Museums and Excitement

[ Thread ][ Subject ][ Author ][ Date ]
Tue, 3 Sep 1996 23:46:07 -0400

In answer to the person who said that art museums need to change to become as
exciting as places like the Air and Space Museum at the Smithsonian, I agree,
especially in relation to the way many museums present the works.

As the Education Curator at a contemporary art museum, I can say that
presentation has something to do with the response of audiences to art. A
favorite part of our museum, in Honolulu, is the sculpture garden, with
several large scale, often humorous three-dimensional works displayed in a
beautiful garden setting. Teachers often comment that the museum is a
favorite visit for their kids. Perhaps some of the interest comes from the
nature of the work, which is often quite accessible to young people.

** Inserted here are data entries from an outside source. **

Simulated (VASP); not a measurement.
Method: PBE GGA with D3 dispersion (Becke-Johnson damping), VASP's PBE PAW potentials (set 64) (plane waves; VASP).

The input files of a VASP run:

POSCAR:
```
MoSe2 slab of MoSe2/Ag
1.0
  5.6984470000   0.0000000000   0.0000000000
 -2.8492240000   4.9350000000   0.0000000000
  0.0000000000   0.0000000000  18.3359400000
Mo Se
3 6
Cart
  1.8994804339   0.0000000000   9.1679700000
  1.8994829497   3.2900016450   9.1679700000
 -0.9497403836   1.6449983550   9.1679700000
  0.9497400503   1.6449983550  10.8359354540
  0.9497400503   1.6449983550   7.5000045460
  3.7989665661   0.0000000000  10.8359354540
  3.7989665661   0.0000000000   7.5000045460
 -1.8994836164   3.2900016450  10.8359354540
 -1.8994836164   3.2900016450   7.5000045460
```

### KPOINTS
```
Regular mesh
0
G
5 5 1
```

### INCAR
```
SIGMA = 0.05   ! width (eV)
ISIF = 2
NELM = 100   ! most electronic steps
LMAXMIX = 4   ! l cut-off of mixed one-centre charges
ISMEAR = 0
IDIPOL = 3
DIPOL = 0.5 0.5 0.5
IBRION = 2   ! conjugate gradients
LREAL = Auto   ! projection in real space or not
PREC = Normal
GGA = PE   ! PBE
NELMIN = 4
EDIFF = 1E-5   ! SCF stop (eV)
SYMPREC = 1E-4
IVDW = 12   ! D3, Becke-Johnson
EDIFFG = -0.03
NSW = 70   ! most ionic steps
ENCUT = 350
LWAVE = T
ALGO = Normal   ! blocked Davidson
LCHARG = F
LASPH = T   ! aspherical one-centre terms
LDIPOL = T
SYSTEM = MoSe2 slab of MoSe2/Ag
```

To help solve the problem of boring visits, teachers/parents can go a long
way by limiting exposure and focusing with the kids so that they have a
chance to begin to see all of the exciting objects before their eyes. I
personally hate shopping for clothes because I become overwhelmed by the many
choices after a while. And it's the same with art. Each work of art is a
world unto inself and it's important to help viewers slow down and take the
time to look at an individual work.

At The Contemporary Museum, we help teachers develop lessons and activities
to help them visit the museum and individual exhibitions in ways that excite
the eyes of their students and engage their minds. Integrating hands-on
activities helps as well. In the past year, we've had high school English,
Physics and Social Studies classes, the entire seventh grade of two schools,
and elementary literature, science and math classes, in addition to the art
students. Museums are such a wonderful resource!

A very simple exercise to do with kids at an art museum is to have them
choose one work they like or dislike, name and describe the work, and explain
why they like or dislike the work. Then have the kids pair up and talk about
their choices (or talk in the large group). I've seen this exercise work
successfully with elementary age kids through college students.